Kosovo shutters 6 Serbian bank branches in crackdown on dinar usage

The Kosovo Police closed six branches of a Serbia-licensed bank on Monday, enforcing a ban on the use of the Serbian dinar currency in the country. This move has escalated tensions between Kosovo and its neighbor, Serbia.

The police statement announced the closure of the Postal Savings Bank branches, following a request from financial institutions questioning their legitimacy and based on authorization from the prosecutor’s office.

On February 1, the government mandated the adoption of the euro currency in areas of Kosovo predominantly inhabited by the ethnic Serb minority, aligning with the rest of the country, and discontinued the use of the Serbian dinar.

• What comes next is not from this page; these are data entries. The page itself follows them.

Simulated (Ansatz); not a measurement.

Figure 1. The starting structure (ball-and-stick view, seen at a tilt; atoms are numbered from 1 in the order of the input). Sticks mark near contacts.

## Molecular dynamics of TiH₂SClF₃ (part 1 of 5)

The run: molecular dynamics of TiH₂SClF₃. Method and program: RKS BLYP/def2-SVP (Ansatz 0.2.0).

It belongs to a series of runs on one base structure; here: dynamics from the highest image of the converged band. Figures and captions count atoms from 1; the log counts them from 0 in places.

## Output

The implementation of this decision was postponed for approximately three months due to pressure from the EU and the United States, who expressed concerns about its potential negative impact on the ethnic Serb minority in northern Kosovo.

In Kosovo, the euro is widely used, despite the country not being a member of the EU. However, in northern Kosovo, where the population is predominantly ethnic Serb, the dinar remains in circulation. Many Serbs in the region rely on financial assistance from the Serbian government, often distributed in dinar cash.

Brussels and Washington urge both nations to implement agreements reached in February and March of last year between Serbian President Aleksandar Vučić and Kosovo Prime Minister Albin Kurti.

The normalization talks facilitated by the EU have made limited progress, particularly following an incident last September involving masked Serb gunmen and Kosovo police, which resulted in four fatalities and heightened tensions.

Serbia and Kosovo have both expressed their aspiration to join the EU, but the bloc’s foreign policy chief, Josep Borrell, has cautioned that their resistance to compromise jeopardizes their prospects.

Serbian forces engaged in a war against ethnic Albanian separatists in 1998-99 in what was then the province of Kosovo. The conflict claimed the lives of approximately 13,000 individuals, primarily ethnic Albanians, and culminated in a 78-day NATO bombing campaign that forced Serbian forces out. In 2008, Kosovo proclaimed independence, which Belgrade continues to contest.